IUCN Director General Inger Andersen visited the West African region from 25 February to 4 March 2018. She visited Mauritania and Senegal where IUCN has had a presence since 1986. This visit was an opportunity for the Director General to breathe new life into the region.
IUCN is celebrates its 70th anniversary in 2018 and the Director General’s first visit to the region since taking office in 2015 was an opportunity to celebrate this event. She used the occasion to invite all stakeholders to become more involved in the protection of our planet for the well-being of all, and to join in the 70th anniversary celebrations taking place around the world this year.
During her stay, Ms. Inger Andersen met with the leaders of the countries visited to discuss the environmental agenda at both the global and regional levels. Meeting with IUCN staff, Members, Commission experts and Union partners, she discussed major environmental challenges and prospects for collaboration for a healthier world that values and conserves nature. This visit to the region also provided Ms Andersen the possibility of sharing her vision of IUCN, as Director General, for the coming years.
In Mauritania, where she made her first stop (from 25 February to 7 March 2018), the Director-General held high-level meetings with the highest authorities in the country, including President Mohamed Ould Abdel Aziz and Prime Minister Minister Yahya Ould Hademine, Minister of Environment and Sustainable Development, Amedi Camara, Secretary General of the Government, Minister Zeinabou Ely Salem, Speaker of the National Assembly, Mohammed Ould Boilil and other ministers, including Isselkou Ould Ahmed Izid Bih (Foreign Affairs and Cooperation) and Nani Ould Chrouga (Fisheries and Maritime Economy). A Memorandum of Understanding was signed by the Minister of Environment and Sustainable Development, highlighting the strenghtening of the collaboration between IUCN and Mauritania, and demonstrating Mauritania’s intention of joining the Union as a State Member.
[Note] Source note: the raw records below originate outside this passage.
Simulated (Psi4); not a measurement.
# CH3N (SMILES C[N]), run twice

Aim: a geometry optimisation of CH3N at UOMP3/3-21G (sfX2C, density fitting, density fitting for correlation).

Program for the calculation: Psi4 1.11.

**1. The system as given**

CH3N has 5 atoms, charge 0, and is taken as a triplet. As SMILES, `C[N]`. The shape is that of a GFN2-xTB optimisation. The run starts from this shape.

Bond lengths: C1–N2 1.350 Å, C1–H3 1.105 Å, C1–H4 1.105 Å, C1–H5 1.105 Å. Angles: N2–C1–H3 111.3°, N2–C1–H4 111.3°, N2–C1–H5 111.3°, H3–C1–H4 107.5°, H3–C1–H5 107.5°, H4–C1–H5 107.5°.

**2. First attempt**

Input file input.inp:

The challenges of nature conservation are all the greater as this country has a wide coastal strip, which is an integral part of the Great Green Wall project in sub-Saharan Africa. Ms Andersen reiterated the importance and strategic position of the country in addressing the environmental challenges of the sub-region and called for more commitments to nature. IUCN has also decided to continue advocacy with financial partners to support conservation efforts in the country's coastal zone.
In Senegal, in addition to staff and Members of the Union, the Director-General met with many public figures, including the Prime Minister's Cabinet Director, the Minister of Foreign Affairs and Senegalese citizens abroad, Sidiki Kaba, the Minister of the Environment and Sustainable Development, Mame Thierno Dieng, the President of the National Assembly, Moustapha Niasse and the President of the Economic, Social and Environmental Council, Mrs. Aminata Tall. Ms Andersen also congratulated Senegal for its commitment to nature conservation, and renewed the call for continued cooperation with IUCN in the same dynamic. "We are going to expand our efforts to protect and restore mangroves in Senegal, and we have seen that in areas where there is no mangrove, the sea is the most advanced. Mangronves are natural barriers to coastal erosion. We will concentrate our work in the Saloum Delta and the Senegal River Valley ", she explained. To this end, the Director General announced: "We have projects under negotiation that run between 10 and 12 million dollars in Senegal. We will be in Senegal to discuss all these issues in July 2018". This step allowed the Director General to participate in a pre-COP Ramsar regional meeting in Dakar.
All of these announcements and the signing of the Memorandum of Understanding have supported IUCN in further strengthening its position in these countries in particular, and in the region in general.